Now, our claim that the end sanctifies the means can have absolute validity only in regard to some absolute end. But all concrete ends are relative and finite. The one and sole absolute end is human welfare, and it is an end which sanctifies all rules and actions, all means, so long as they are subservient to it, but which reviles them as soon as they go their own way without serving it. The human weal is literally and historically the origin of the holy. That which is hale is holy. At the same time we must not ignore the fact that the weal, or hale, in general, the hale which sanctifies all means, is but an abstraction, the real content of which is as different as are the times, the nations, or persons which are seeking for their welfare. It must be remembered that the determination of that which is holy or for the human weal requires definite conditions, that no action, no means, is holy in itself, that each one of them is sanctified only by definite relations. It is not every end which sanctifies the means, but the holy end which sanctifies its own means. But since every real and concrete end is only relatively holy, it can sanctify its own means only relatively.
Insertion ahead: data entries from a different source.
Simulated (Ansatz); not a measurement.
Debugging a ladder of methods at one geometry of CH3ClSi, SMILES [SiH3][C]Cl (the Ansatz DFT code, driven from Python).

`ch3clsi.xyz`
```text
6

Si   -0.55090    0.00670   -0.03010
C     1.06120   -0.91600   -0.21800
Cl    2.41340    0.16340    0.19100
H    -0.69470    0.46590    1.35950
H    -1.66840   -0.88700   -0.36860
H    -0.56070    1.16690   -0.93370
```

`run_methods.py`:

The opposition against our maxim is not so much directed against it, as against the wrong application of it. Recognition is denied and the socalled sanctified ends are accorded only limited means, because there is lurking in the background the consciousness that these ends have only a relative holiness. On the other hand our defense of the maxim does not imply that the various nominally holy means and ends are sanctified because some authority, some scriptural statement, some reason or conscience, has declared them to be so, but only in so far as they answer the common end of all ends, the human welfare. Our maxim of ends does not at all teach that we should sacrifice love and truths to sanctified faith, but neither does it demand that we should sacrifice faith for love and truth. It merely states the fact that, whenever some superior end has been determined by sense perceptions or circumstances, all means contrary to that end are unholy, and that on the other hand means which are generally unholy may become temporarily and individually sanctioned by their relation to some momentary or individual welfare. Wherever peacefulness is actually in favor as a sanctified means, war is unholy. When, on the other hand, man seeks his salvation in war, then murder and incendiarism are holy means. In other words, our reason requires for a valid determination of that which is sanctified certain definite material conditions or facts as premises; it cannot determine the holy in general, not a priori, not philosophically in the old speculative way, but only in concrete cases, a posteriori, only empirically.

If we understand that human welfare is the end of all ends, the ideal of all means; if we furthermore dispense with all special determinations of this welfare, with all personal ideas of it, and recognize that it is different under different circumstances, then we understand at the same time that no means is sanctified beyond the sanctity of its end. No means, no action, is positively sanctified or makes for human welfare under all circumstances. According to circumstances and relations one and the same means may be good or bad. A thing is good only to the extent that its results are good, only to the extent that there is good in its end. Lying and cheating are bad only because they result injuriously for ourselves, because we do not wish to be lied to or cheated. But whenever a sanctified end is in question, the deceptive means used in lying and cheating are called tricks of war. If any one is firmly rooted in the goodness of chastity because he thinks it was ordained by God, we cannot discuss the matter with him. But if one honors virtue for the sake of virtue and abhors vice for the sake of vice, in other words, for their consequences, he admits that he sacrifices the lust of the flesh to the end of good health. In short, he admits that the means are sanctified by the end.

In the Christian conception of the world, the commandments of its religion are absolutely good for all time, they are considered good because Christian revelation declares them to be so. This conception does not know that, for instance, its acme of virtue, the specifically Christian virtue of abstemiousness, received its value only by contrast with corrupt heathenish licentiousness, but that it is not a virtue when compared to reasonable and normal satisfaction of material needs. It deals with certain means which it calls indiscriminately good without any relation to their ends, and others which it calls indiscriminately bad in the same absolute way. And for this reason, it opposes the above named maxim.